I'm so thankful that I didn't actually post the entry that I can only vaguely remember writing last night. I hadn't planned on going out last night, but my mom invited me to hang out with a group of her friends, and after a couple drinks, I decided that I might as well stay out, so I went to the karaoke bar (with a couple other stops thrown in beforehand). I had a really good time, met some new people, and generally was way more forward/outgoing than I usually am. Unfortunately, I was also more forward/outgoing than I'm now comfortable with.I sort of had an "audition" for singing in a band - got to talking to a guy & a girl who have a band, and might kind of be looking for someone for rythm guitar/vocal work. I'm really glad I was outgoing enough to talk with them about it, and even to sing something for them to hear, but I also know that I was three sheets to the wind, and there's no way I could have sounded any good. I *did* mention this to her, so who knows? I'm obviously not expecting anything, but I can count it as one more step towards coming out of my self-imposed shell.
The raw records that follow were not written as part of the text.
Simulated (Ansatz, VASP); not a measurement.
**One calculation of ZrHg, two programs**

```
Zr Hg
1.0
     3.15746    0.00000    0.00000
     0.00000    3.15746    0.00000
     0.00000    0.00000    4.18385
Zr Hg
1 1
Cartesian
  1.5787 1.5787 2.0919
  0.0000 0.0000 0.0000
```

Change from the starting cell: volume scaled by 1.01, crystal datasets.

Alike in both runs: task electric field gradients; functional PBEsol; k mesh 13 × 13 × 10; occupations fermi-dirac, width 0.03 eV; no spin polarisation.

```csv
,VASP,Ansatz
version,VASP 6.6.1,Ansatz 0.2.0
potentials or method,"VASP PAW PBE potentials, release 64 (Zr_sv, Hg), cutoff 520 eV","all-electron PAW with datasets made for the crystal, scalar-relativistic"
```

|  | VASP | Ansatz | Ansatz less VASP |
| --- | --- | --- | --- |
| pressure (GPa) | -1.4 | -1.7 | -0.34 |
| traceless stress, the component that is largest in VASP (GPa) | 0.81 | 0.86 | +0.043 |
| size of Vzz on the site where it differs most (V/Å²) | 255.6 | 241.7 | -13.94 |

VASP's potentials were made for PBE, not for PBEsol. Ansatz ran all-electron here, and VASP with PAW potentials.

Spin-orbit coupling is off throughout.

I also happened to talk to the assistant dj, blondie, a couple times. The first few times were fine, but at the end of the night, (and I've no idea what my segue was) I ended up asking if she was single. There was a few-minute conversation about it, and though I can't recall all of it, I think I might have made her uncomfortable. Her band has a show this Friday, and I told her I'd be there for it. I feel like I've got to apologize, in case I *was* too forward, blame it on too much liquor, and hope that she thinks it was no big deal. At least, for a change, I actually said something, rather than pining from afar, right? Even if nothing comes from it, at least I successfully stepped out of my comfort zone, without feeling total embarrasssment the next day! (slight embarrassment, yes - total? no!)
Also, I apparently lost three hours last night. i mentioned writing an entry last night - I got on the computer this morning and it was locked up, wouldn't even show the desktop. I restarted it, and everything was gone, so I went to my typical websites to see if I posted anything stupid. I hadn't, but I did find a post from my on one site, that was made at 6am!? WTF!? I also left the tv on all night, so the only thing I can figure is that I fell asleep at the computer sometime after having gotten home between 2:30-3am, woke up around 5:30, kept surfing (because I remember looking through this particular thread before posting) went to bed without setting my alarm, and ended up being late for work today. fortunately, nobody keeps tabs on me, so I can just work late to make up the time.
Anyway, I'm trying my hardest to not let myself feel foolish for my atypical drunken behavior. Normally by now I feel like an idiot, and tell myself not to show my face around for a while. I hope that doesn't happen this time. I also hope I can eventually learn to be outgoing on my own, without drinking - I really don't like getting drunk, but right now, it's my only release.
I also hope I didn't make more of an ass of myself than I remember. That would really suck, although it might finally convince me to give it up.